On several occasions in the text, the terms "stochastic" and "statistical" will be used, sometimes in place of the adjective "random". Strictly speaking, these three terms do not necessarily have similar properties. While the term "random" is frequently used to designate variables that have no deterministic character, this is not the case for variables in the stochastic or statistical sense.
For example, today's weather forecasts provide daily proof that average temperatures in a given geographical location at any given time of year are perfectly predictable. On the other hand, the actual temperature estimated over the long term remains randomly situated around the average. For this reason, the temperature variable has the properties of a stochastic variable. As for the term "statistics", its use is generally confined to the construction of databases fed by random variables. It is also used to describe the criteria attached to these data. For example, the margin of uncertainty generated by calculating the mean value of a population of N random variables is based on statistical properties.
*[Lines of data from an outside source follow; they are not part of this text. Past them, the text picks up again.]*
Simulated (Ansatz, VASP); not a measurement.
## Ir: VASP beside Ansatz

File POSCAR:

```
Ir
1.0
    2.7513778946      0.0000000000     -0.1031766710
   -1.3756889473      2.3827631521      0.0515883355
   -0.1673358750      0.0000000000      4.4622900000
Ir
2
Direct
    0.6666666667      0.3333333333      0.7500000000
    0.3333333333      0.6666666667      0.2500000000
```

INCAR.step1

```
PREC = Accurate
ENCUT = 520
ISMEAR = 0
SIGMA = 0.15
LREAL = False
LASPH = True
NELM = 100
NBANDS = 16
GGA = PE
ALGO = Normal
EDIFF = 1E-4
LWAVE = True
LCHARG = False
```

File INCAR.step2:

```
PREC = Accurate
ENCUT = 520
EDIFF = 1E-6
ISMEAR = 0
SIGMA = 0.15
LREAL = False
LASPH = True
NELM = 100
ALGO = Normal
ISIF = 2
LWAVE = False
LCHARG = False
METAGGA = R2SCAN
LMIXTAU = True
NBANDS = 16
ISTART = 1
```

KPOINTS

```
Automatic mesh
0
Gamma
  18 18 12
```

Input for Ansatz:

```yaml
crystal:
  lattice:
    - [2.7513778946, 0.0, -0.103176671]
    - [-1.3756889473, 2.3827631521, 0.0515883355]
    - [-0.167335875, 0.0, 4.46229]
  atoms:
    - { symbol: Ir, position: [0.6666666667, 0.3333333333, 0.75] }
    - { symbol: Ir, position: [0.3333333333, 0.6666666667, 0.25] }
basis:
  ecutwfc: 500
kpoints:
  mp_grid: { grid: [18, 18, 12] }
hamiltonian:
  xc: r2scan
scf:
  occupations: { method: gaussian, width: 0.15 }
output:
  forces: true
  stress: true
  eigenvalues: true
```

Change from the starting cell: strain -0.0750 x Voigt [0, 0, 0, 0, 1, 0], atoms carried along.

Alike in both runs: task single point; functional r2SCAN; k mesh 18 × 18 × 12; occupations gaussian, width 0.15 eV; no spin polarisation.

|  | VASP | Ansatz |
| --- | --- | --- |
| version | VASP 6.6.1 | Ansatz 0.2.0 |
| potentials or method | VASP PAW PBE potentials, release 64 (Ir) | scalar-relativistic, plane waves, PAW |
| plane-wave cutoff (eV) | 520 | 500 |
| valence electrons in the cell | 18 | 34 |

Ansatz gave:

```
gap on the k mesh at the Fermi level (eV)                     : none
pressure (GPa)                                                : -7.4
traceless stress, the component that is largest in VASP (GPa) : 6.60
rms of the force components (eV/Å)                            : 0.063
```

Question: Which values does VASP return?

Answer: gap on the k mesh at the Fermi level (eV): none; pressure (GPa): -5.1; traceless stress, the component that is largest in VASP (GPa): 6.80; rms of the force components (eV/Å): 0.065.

The article is divided into six sections, each of which is devoted in turn to the definition of events and random variables, the probabilities of discrete random variables, the probability densities of continuous random variables, the calculation of averages and moments, the usual laws of probability and, finally, the extension of probability theory to two or more random variables.
The various subdivisions of the six paragraphs are enhanced by examples taken mainly from the kinetic theory of gases. Indeed, the link between the microscopic mechanics of molecules and the thermodynamic concept provides an ideal case study for the field of application currently under consideration.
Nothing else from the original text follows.